The National Futures Association (NFA) watches over the commodities and futures markets in the United States. As a regulatory agency, it protects investors from fraudulent commodities and futures activities. It aims to maintain investor confidence by developing rules, programs, and services that safeguard market integrity. It also helps resolve consumer complaints.
It was created by the Commodity Futures Trading Commission (CFTC) in 1982, under the Commodity Exchange Act. This legislation contained a provision that gave the futures industry the right to create a futures organization. This organization was expected to regulate the futures industry, based on the rules created by CFTC.
In 1998, the NFA granted online access to Background Affiliation Status Information Center (BASIC), which provides information on institutions registered with CFTC. These institutions comprise firms and individuals that engage in futures business with the public. There are currently around 4,200 NFA member firms and 55,000 NFA associate members.

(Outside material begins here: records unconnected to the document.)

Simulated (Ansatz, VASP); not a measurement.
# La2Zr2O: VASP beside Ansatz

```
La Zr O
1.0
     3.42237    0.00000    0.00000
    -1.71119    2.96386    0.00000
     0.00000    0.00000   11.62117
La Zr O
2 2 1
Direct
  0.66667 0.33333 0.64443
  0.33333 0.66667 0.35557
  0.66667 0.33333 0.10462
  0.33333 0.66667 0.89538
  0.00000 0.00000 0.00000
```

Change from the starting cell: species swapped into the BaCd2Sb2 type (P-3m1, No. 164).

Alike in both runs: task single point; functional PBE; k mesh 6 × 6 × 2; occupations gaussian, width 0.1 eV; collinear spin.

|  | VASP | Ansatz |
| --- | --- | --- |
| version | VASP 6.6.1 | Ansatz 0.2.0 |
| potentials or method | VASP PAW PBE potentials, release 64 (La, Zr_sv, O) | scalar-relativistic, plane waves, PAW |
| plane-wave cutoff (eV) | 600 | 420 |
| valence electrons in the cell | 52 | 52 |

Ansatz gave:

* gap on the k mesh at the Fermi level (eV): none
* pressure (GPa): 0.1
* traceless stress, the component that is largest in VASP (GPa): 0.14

The NFA’s Membership Committee is in charge of reviewing decisions made by the NFA President regarding eligibility for membership in the NFA. This committee is made up of 11 individuals.
Business Conduct Committee
The NFA’s Business Conduct Committee (BCC) is composed of nine members, three of whom should not have any affiliation with an NFA member. These BCC officials serve three-year terms. They are responsible for reviewing audit and investigative reports by the NFA compliance staff.